But Platonic is also pure, uncompromising comfort television. It’s smart, nuanced stuff without ever taxing a brain cell. Creators Francesca Delbanco and Nicholas Stoller have pitched their central friendship perfectly: Rogen’s Will and Byrne’s Sylvia explore the idea of co-dependency between a straight man and a straight woman, and how it naturally leads to other people’s heightened suspicions, without ever pulling a When Harry Met Sally.

It was the faintest of possibilities in season one, but there’s not even a lick of it in season two. And that offers a refreshing emotional maturity which otherwise allows its stars, with that impeccable comic timing of theirs, to push their antics to an extreme without crossing the line of believability. There’s a liquor store heist this season, involving an imaginative pronunciation of the words “Veuve Clicquot”, and a run-in with a young actor (Milo Manheim) I can only really describe as an evil Timothée Chalamet.

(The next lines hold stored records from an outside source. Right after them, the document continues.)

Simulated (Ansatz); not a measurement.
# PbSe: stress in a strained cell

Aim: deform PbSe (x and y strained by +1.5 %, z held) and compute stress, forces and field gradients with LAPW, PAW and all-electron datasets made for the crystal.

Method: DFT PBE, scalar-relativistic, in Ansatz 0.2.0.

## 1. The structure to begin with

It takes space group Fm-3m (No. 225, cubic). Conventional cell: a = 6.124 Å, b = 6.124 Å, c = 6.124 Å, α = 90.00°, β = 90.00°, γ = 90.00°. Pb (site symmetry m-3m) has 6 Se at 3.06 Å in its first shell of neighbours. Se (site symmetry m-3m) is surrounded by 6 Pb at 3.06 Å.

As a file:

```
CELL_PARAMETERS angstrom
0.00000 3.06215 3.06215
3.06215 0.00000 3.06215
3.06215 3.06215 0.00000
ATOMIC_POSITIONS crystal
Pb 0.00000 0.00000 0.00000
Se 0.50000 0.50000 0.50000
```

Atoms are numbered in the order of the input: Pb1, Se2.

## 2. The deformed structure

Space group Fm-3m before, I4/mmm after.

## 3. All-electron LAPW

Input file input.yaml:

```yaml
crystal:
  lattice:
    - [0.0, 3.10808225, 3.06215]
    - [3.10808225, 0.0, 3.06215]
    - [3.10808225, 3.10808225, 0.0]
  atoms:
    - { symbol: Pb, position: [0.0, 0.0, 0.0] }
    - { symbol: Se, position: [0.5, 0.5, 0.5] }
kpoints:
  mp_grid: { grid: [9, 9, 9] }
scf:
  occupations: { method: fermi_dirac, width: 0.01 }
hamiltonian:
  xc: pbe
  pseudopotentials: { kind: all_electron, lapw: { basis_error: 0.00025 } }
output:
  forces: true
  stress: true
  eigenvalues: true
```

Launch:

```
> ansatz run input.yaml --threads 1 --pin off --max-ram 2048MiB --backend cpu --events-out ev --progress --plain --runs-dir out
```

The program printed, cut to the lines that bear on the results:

This season, Sylvia has full-force launched herself into her dream gig as a party planner, with the responsibility for organising Will’s upcoming nuptials to sickly sweet CEO (and his direct boss) Jenna (Rachel Rosenbloom). Yet, it’s an unavoidable truth that Will is a very different person around the two most important women in his life, which kicks off the season with a nice and meaty question: is he not comfortable being himself around his fiancée? Or is being around Sylvia making him revert to some old, chaotic version of himself that he’s since grown out of?

Rogen and Byrne, who synced so well together on Stoller’s Bad Neighbours films, have quietly become one of the best double acts working today. Rogen is the straight man who thinks he’s the laidback, funny man, while Byrne is the actual funny man who exhausts herself trying to act as the straight man. He plays up his distinctive laugh as a kind of nervous reflex, since Will is so desperate to make everyone around him think his bright-patterned shirt and bucket hat, microbrewer personality is authentic, when he’s really just a nice but deeply insecure sort of guy.

And Sylvia seems always on the edge of a manic episode because the demands to be an accomplished mother, wife, businesswoman, and fun, spontaneous friend exist far beyond what she’s naturally capable of, which results in some incredible bits of comedy, including what might be the greatest use yet of Katy Perry’s Roar.

What’s been particularly nice about season two, however, is that the show’s learned to make better use of its supporting characters. Luke Macfarlane’s Charlie, Sylvia’s himbo lawyer husband, gets an entire narrative arc based around his love of Jeopardy!, while Sylvia’s bestie Katie (Carla Gallo) has a podcast in which she talks exclusively in forced vocal fry and empty aphorisms like “don’t ask, don’t get”. Platonic is, well, the Platonic ideal of the sitcom: silly, self-aware, but smart and relatable, too.